Colorado Politics

DENVER COUNCIL NEWCOMERS | Meet District 5’s Amanda Sawyer

Amanda Sawyer, Denver City councilwoman-elect, representing the city’s 5th District.
(Courtesy photo)

Former U.S. House Speaker Tip O’Neill once famously declared that “all politics is local,” back in 1935 when he first ran for public office.

Newly-elected Denver City Councilwoman Amanda Sawyer is a living example of that adage.

Sawyer, a 40-year-old lawyer and mother of three girls, defeated incumbent Mary Beth Susman in the June 4 runoff election to represent City Council District 5.

She will represent a district that stretches from Colorado Boulevard east to the Aurora border and from Colfax Avenue south to Tennessee and Mississippi Avenues, including part or all of Hale, Montclair, Hilltop and Lowry.

Like O’Neill, the race was Sawyer’s first campaign and its origin was very local – as in right up the block from where her family lives.

EDITOR’S NOTE

This is Part 2 of CoPo’s series on the five newly elected members of the Denver City Council.

“I’m one of those people who never meant to do this. I never meant to run for office,” Sawyer said in an interview with Colorado Politics.

But Sawyer said she was concerned about a proposal to build 23-micro apartment units across three parcels on Holly Street.

Sawyer said the project sounded good in concept but she felt it was not a good fit for a two-way street through a residential neighborhood. So, she started looking into the re-zoning process.

“And people said to me, what? It’s just going to be a rubber stamp. Don’t even bother fighting against it. It’s going to happen,” Sawyer recalled.

“And that’s what opened my eyes to well what do you mean we aren’t going to engage the community and figure out why it is the way it is,” she added.

Ultimately the project was not approved. But a campaign was born.

Sawyer said she asked her husband “Do you think I’d be crazy if I said I wanted to run for city council?” and he said “Yes. So, I think you should do it anyway.”

She ran in an election cycle in which Denver’s unprecedented growth spurt made concerns over development one of the top issues in the race.

Sawyer was one of three challengers who defeated incumbent council members, something very unusual in Denver.

While she is reluctant to talk about the other districts because she doesn’t know them as well, Sawyer said she is convinced that complaints over how development has happened was a factor that propelled her victory in her district.

“People are really feeling like they’re not being heard. Like they are not being listened to,” she said.

That said, Sawyer said she is not certain why voters sent a mixed message by re-electing Mayor Michael Hancock to a third term after a campaign in which growth and development issues were front and center.

But she has a theory about what happened.

“I think what we saw here was a situation where a lot of people felt that they were willing to give the mayor another four years and support him for four years with the tradeoff that the people who were his most vocal supporters on council then didn’t continue their position,” Sawyer said.

On the morning after the election, Hancock specifically said he was sorry to see Susman and 9th District Councilman Albus Brooks defeated, citing the work they had done on major issues in the city.

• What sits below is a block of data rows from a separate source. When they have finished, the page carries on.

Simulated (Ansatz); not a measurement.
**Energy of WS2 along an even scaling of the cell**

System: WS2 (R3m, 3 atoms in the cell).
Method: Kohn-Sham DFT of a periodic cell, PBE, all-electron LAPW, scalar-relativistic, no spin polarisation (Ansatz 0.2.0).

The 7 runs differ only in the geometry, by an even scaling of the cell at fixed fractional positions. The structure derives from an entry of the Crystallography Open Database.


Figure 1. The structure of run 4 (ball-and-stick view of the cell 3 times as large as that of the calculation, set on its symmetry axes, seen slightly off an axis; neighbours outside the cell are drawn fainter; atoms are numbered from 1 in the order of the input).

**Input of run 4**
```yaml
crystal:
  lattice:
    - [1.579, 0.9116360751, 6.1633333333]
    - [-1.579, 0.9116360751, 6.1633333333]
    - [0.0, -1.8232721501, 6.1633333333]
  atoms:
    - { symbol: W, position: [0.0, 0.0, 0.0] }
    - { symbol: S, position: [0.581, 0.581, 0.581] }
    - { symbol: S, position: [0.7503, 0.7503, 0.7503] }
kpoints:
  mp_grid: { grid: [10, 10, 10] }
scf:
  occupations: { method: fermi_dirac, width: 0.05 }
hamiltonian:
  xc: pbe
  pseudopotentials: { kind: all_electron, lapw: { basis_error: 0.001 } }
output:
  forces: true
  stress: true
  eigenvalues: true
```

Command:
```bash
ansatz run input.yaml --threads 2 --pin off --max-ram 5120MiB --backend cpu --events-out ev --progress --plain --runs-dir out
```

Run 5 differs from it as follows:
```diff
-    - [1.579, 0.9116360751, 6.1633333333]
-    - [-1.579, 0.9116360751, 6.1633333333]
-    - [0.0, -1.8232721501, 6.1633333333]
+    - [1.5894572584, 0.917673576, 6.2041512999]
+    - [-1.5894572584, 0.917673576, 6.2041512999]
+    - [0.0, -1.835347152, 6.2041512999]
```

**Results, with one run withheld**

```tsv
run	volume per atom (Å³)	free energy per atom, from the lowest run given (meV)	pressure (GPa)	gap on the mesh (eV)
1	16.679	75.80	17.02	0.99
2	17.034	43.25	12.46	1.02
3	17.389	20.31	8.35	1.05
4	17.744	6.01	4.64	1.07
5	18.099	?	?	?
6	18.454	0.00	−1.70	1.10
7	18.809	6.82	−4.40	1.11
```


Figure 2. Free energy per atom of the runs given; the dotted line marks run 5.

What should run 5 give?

Sawyer said she suspects voters were not so much sending a mixed message as splitting their ticket.

“I think everyone was ready for change except that they weren’t ready for, you know, a different mayor yet, and so what the voters did was split that down the middle,” she said.

As she approaches her July 15 swearing in, Sawyer said she does not have one overarching issue that she plans to pursue on the council.

“I know the things that I feel strongly about,” she said. “But it really doesn’t matter what I feel strongly about. It matters what the people who live in the city of Denver feel about.”

She said the voters clearly want to see solutions on issues such as homelessness, transportation and the addressing the return of air quality problems like the brown cloud.

“These are all things I hear the voters saying matter to them,” she said.” So, those are the kinds of things that will take onto council with me and look into.”

She also mindful that while she’s one of five new council members, she also is part of a deliberative body of 13 council members, most of whom she barely knows.

Sawyer said she looks forward to getting to know them and collaborating on solutions to the issues that she heard about from voters on the campaign trail.